I no sooner report that all has calmed down here, and I go and set my house afire!! A couple of weeks ago, I tossed a bath towel from my bathroom floor down the clothes chute that goes from my upstairs bath to my basement laundry room. This is the very same clothes chute that I constantly encourage my teens to use, rather than throwing their dirty clothes on the bathroom  floor. I also remind them how important it is to actually walk down the steps to the laundry room to check where those clothes end up. In our old house, built in the early 1920s, some brillliant designer or builder had the bright idea to build the clothes chute smack next to the hot water tank. So, when you throw clothing down the chute, you really need to go down and make sure that it hasn't  landed too close to the flame under the tank. I should have taken my own advice!

Okay, that said, back to my story. I threw the towel down the chute, and then got into the shower. After a few minutes, my 20 year old son was at the bathroom door yelling, "Mom -- something is on fire in the basement!!" Those are mighty scary words! When I pulled back the shower curtain and turned off the water, I could hear the smoke alarms going off. When I wrapped a towel around my soaking wet self and opened the bathroom door, I saw billowing white smoke (already at the 2nd floor!!) and smelled the burning whatever it was!
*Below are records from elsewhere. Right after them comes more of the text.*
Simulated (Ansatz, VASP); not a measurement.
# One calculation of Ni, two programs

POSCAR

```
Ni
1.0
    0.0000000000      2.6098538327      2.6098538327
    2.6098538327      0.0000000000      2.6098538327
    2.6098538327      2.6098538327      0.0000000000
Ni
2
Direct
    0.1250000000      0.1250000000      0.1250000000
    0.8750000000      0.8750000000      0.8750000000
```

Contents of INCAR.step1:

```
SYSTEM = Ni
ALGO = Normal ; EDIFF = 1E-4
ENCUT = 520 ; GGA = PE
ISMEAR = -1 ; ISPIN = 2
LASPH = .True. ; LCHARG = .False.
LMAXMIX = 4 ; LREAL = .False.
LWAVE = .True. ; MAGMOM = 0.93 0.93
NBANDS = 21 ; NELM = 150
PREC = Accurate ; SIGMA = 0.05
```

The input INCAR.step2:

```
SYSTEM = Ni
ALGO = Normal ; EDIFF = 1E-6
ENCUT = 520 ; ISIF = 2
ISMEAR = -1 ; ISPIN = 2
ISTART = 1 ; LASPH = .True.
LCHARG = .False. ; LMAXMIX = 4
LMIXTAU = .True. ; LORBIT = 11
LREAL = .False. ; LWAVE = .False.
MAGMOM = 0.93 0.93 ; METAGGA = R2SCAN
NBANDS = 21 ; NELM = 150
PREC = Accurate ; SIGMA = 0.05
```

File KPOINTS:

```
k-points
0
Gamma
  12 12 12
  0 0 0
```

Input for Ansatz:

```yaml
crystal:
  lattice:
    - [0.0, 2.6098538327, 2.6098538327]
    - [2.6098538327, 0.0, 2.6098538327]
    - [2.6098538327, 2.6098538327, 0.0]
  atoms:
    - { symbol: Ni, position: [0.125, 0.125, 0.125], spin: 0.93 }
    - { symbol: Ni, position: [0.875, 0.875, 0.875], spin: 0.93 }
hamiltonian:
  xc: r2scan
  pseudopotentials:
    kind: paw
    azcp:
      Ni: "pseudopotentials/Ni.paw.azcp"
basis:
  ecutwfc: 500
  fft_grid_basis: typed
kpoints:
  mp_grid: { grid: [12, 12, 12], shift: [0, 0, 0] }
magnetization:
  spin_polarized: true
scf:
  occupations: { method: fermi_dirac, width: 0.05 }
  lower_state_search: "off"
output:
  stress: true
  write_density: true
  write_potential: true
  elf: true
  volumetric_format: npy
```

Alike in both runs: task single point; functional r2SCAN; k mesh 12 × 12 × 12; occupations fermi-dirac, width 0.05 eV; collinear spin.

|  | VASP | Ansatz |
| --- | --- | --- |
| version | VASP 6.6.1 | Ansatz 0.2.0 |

I ran with my towel to the basement, turning off smoke alrams as I went, and calling to my son to stay upstairs and phone 911 for the fire department. I had no idea what I would find when I got to the basement! As I rounded the bottom of the steps, I could see flames -- the water tank was in flames caused by the towel which had caught on the flex pipe and hung to the floor, then caught on fire from the gas flame under the tank. The towel and the side of the tank were in flames now. A table sitting next to the tank was also on fire, as was a throw rug on the floor.

So many things ran through my mind in those first seconds after seeing the flames. I have never experienced a house fire before. I knew I had to put it out if I could. I knew the tank was natural gas and posed an explosion hazard, but I was not sure where the gas shutoff valve was. There was water spraying out of the bottom of the tank, so I absent-mindedly turned off the water running to the tank - duh! It's a 40 gallon tank full of water -- it's gonna lose water for a while. Mind you, I am still holding my towel that I grabbed on my way out of the shower. There is no way you can fight a fire while holding a towel around you -- this was no time for modesty I decided, so I let the towel drop. I grabbed the wet throw rug from the floor and smothered the rug that was on fire. Then I ran to the utility tub, ran some water into a scrub bucket and ran back to the tank and threw the water on it. Not nearly enough water to put out the fire. I pulled the burning towel off the tank with a dowel rod that was sitting nearby and smothered that with the wet throw rug. Ran back for more water in the bucket -- I did this bucket thing about 5 times and finally put out the fire on the tank and the table. All the while I was running naked across my laundry room, I was praying to God not to let the tank explode. I was seeing headlines in the local papers abut this crazy naked woman whose charred body was found blown out of her home by a flaming hot water tank! Not a pretty picture!

Just as I doused the last of the flames, my son yelled to me that the firemen were coming. About time, I thought! Then I realized that I had better get some clothes on! I grabbed my towel from the wet floor, wrapped it around myself, and ran back upstairs, telling my son as I flew past to let the guys in while I got dressed. When I returned downstairs, I explained to them that I had put out the fire, but I didn't  mention the naked part of the story (some things are better left out.)  The house was filled with smoke from the basement to the 2nd story. The firemen brought in these huge fans, opened all the doors and windows (not fun during January in Ohio!) and sucked all the smoke out of the house in about a half hour. The smoke smell stayed for a couple of days. The plumbers brought me a new tank the same day. We cleaned up the mess in the laundry room and I re-washed all the clean laundry that was down there, which all smelled like burning bath towels. I have been counting my blessings every day since -- the fire chief told me if my son had not been home to hear the smoke alrams, and if I had finished my shower before discovering the fire, it is likely that my entire basement and main floor would have been in flames by then. I am still wondering who told him that Ii take long showers . . .  hmmm. Well, like I said, there is never a dull moment around here!

PS - it seems the crazy junk in my life is far more interesting these days than what I am doing with wool and paint! When it all gets dull again, I'll have more news about Folk 'n'  Fiber!